One of my absolute favorite shows is “The Wire.” Ask any of my friends and they will tell you I love, LOVE this show. The acting is incredible and the concept of it was unlike anything I had ever seen before in episodic television.
On the surface the show is about illegal drugs, and that’s the entire focus of season one. But that’s just really used to frame and explore a multitude of societal issues and how they intersect in obvious and less obvious ways. So while the business of illegal drugs remains part of the storyline in subsequent seasons, seasons two through five dive deeper into a multitude of areas like education and schools, law enforcement, local politics, and the news.
I think one of the brilliant things “The Wire” *does is force viewers to confront cause and effect. After all, there’s always more to what you see. In the process, it reminds us that some of the solutions to major societal issues may be “simple,” but simple rarely means easy. (*The series ended in 2008, but you can still watch in on Netflix.)
If you’re familiar with me and how my brain works, it won’t surprise you to discover that I thought of the show this past Thursday, August 13. For many, it was just another day. For Black women, however, this date is pretty significant. It is “Black Women’s Equal Pay Day” and represents the amount of time she has to work, in the current year, in order to match the earnings of her White male counterpart…the year before! Or, a total of 19-months. Crazy!!
Culturally, we give a lot of lip service to closing the wealth gap. But how will that ever be possible if the gender and racial wage gap remains what it is – both in terms of the dollar amount and the timeline?
Yeah, this is a rhetorical question. And it is one of the reasons I’ve never been shy about my disdain for the traditional financial literary movement. You know: the one that, for example, tends to over-emphasize (a) the math of money, and (b) personal choice when it comes to personal finances (and success with money), whilst minimizing systemic factors such as wage stagnation. (Every April – “financial literacy month” – I rant about this. Here’s just one of my pieces.)
An answer to my rhetorical question is to increase wages.
Okay, simple enough. But it is also very complicated. Because money is never just about money.
An unusual parallel
I should pause here and say a few things:
First, I pose plenty of questions below, but have absolutely no answers. Plus, being a compensation expert is not one of the hats I wear.
Second, the purpose of today’s piece is this: whether we’re reacting to societal issues like the illegal drug trade, decreasing and eliminating the wage gap, or addressing personally challenging issues that hit closer to home, implementing the “simple” solution (or answer) is often the hardest part.
Much like “The Wire” showed with tackling the illegal drug trade.
Where to start?
The non-money element…
One challenge with the wage gap is identifying the cause. What role does the industry in which someone works play; what about the role of experience and education? Or, what about straight up discrimination?

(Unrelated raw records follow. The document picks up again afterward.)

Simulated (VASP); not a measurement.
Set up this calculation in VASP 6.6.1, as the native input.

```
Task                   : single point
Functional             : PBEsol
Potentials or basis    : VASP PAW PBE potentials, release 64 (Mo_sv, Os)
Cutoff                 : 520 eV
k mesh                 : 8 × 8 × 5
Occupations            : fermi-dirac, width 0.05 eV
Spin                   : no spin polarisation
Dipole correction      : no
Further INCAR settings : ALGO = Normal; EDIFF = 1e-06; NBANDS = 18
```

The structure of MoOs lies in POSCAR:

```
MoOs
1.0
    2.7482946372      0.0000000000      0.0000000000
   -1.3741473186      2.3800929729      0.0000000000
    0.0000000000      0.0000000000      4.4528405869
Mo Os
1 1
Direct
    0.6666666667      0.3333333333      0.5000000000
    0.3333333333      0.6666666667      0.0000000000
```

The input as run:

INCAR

Being willing to explore which of these individually or collectively is a contributing factor is a good place to start.
The money element…
Currently, only three states provide a minimum wage of $15/hour. The bill the House passed doesn’t make this a federal requirement until 2025. From what I’ve read, even when every state adopts this, it still will not cover the cost of living. So, there’s that.
Then there’s this: Per Siri Chilazi, a research fellow at the women and public policy program at the Harvard John F. Kennedy School of Government, “The highest paying jobs that require the most education show the largest wage gaps.” She goes on to say that, “The smallest wage gaps are on the low-end of the income spectrum because those jobs have more of a standardized wage structure.”
My takeaway from her statements is that the higher you climb the corporate ladder, the more transparency is required when it comes to compensation. In my opinion, this type of transparency also applies to my fellow entrepreneurs who are speakers for hire.
Side note: Remember the story of Octavia Spencer and Jessica Chastain?! They are a great example of two people who were willing to be transparent with each other, first. And that led to changes being made by the studio, second.
What’s the cost?
Yes, there is a financial cost to companies for closing the gender wage gap. A profile of Salesforce on Inc.com states that the company spent more than $10 million on salary adjustments to ensure wage parity.
Doing the right thing can be costly, sometimes. But that doesn’t mean other publicly-traded companies of 100 employees or more shouldn’t follow their example. The key is doing it without sacrificing the financial health of the entire company.
There’s also the financial cost of inaction. In terms of the overall economy, it is estimated that closing the gender pay gap would add $512 billion to the economy. While, I can’t remember the timeline associated with this number, even if that’s spread out over several years, that’s a lot of money not circulating throughout our economy.
And of course, as I mentioned previously, Black women lose out on roughly $1 million over the course of their career due to the wage gap. That means there’s a limit to the resources available to them so that they can invest in the stock market (inside or outside of retirement accounts), start a business, invest in real estate (either primary home or as investment property), or save more or pay down debt.
It’s been over a year since the House passed the Paycheck Fairness Act (H.R. 7). However, the Senate has failed to bring it up for a vote.
Of course, this legislation alone won’t solve the problem of pay inequality. But, it would have a significant impact. So the next time your Senator holds a townhall you may want to ask where they stand on this issue.
It’s All Connected
The thing I found brilliant about how “The Wire” tackled the illegal drug trade is also what I find interesting about the conversations had about the wage and wealth gaps. These tend to become part of the major news cycle in March, August and October. March for White women; August for Black women; and October for Latina women.
For starters, the media coverage and the conversations it sparks invites us to discuss and explore the many dimensions of cause and effect. And, in the process, it causes us to wrestle with why this remains a recurring issue. Second, you and I are quickly reminded that even if the solution (or answer) seems “simple” on the surface, implementing it is far from.
Third, if you’re reading this as a man or aren’t a BIPOC woman and feel the wage and wealth gaps are someone else’s problem, I humbly ask you to reconsider that stance.
Because what happens to one of us will eventually affect all of us.